Thank you, Mr. Chairman and Shimon, and I offer you, Mr. Chairman, an 
opportunity to make a brief comment, and then Foreign Minister Peres.

CHAIRMAN ARAFAT:  First of all, we have to thank His Excellency to give 
us this very important opportunity, and this meeting today is one of 
the most important results of what had been agreed upon yesterday.  We 
hope that what had been mentioned and what had been discussed, 
especially the industrial zones and the water treatment and all other 
projects, will be very soon implemented because we are in need of it, 
as you know.

We hope for that through this coordination between all of us.  And we 
hope that we will have also, besides that, the support and agreement 
with the Jordanians and the Egyptians so that we can have a full 
program in the whole area, including the preparation for the Amman 
Economic Conference, including the investment bank which we have 
discussed together.  But what is important is how to implement 
accurately and honestly and very quickly what has been agreed upon.

I am sure that Your Excellency will push forward with His Excellency, 
Mr. Peres, to get the use of what had been mentioned and has been 
agreed upon.  Thank you very much.

SECRETARY CHRISTOPHER:  Thank you, Mr. Chairman.
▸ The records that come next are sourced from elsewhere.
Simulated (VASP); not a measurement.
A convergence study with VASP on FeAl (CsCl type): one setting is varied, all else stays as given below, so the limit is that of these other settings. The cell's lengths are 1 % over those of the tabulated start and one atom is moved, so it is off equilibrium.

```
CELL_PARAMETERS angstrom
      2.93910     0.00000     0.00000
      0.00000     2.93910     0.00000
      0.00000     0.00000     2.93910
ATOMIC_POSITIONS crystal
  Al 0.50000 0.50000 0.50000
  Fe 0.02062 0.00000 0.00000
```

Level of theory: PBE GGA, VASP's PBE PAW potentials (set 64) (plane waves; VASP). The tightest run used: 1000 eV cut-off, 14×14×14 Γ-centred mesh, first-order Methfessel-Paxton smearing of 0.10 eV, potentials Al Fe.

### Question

FOREIGN MINISTER PERES:  I think I owe the world an explanation.  Many 
of our American friends think that we are taking advantage of the White 
House and the lawn of the White House for ceremony-making.  It is not 
the case.

The real case is that the United States is today heading an 
administration for peace.  For many good years the United States was in 
charge of containing the great dangers of our time.  Today the United 
States is the only country in the world that has the mechanism, the 
will, the capacity, the intellectual interest, and the detailed 
knowledge to really run the peace process -- over all the other places 
-- and we are very grateful for it.  I can say from our point of view 
how important this administration is.

Then I would like to add that in between the peace agreement and the 
peace reality lies the economic success.  I think all of us have to 
mobilize the best we can to enable our Palestinian friends not only to 
gain what they have gained in independence in the way of running their 
lives, but also to make their lives happier and wealthier -- both for 
every individual and all of them.  It is for that purpose that we have 
agreed to follow the Jordanian example and create, as the Secretary 
said, a three-party committee.  We have specific ideas, those are 
industrial parks along side the dividing line between us and the 
Palestinians; instead of putting mines, we want to be build occasions 
for cooperation.

The second point is water and electricity.  These are two materials 
that don't submit to politics; neither electricity nor water don't tend 
to be left or right or respect frontiers.  Unless we follow nature, we 
shall lose it.  We want to have a full cooperation in it, including, as 
the Chairman has said, the Jordanians and the Egyptians eventually as 
well.  Then we want to see what can be done in the way of housing and 
in the way of tourism.

May I say that the chairmanship of the United States, the State 
Department, the Secretary of State is of real and important help and 
meaning.  I believe I have to say it, because we created the impression 
that we are busy in ceremonies; ceremonies are just an occasion to 
raise a glass once we have a justification for it.  But, otherwise, we 
have hard work to do, and we are doing it together very well.  Thank 
you.

QUESTION:  Mr. Secretary, has the Administration decided to provide 
Israel with super computers, and how super are these super computers?  
And, did you make any great headway, you think, in getting countries 
that have been slow in fulfilling their pledges to the new Palestinian 
Authority to kind of get with it, to speed it up at all?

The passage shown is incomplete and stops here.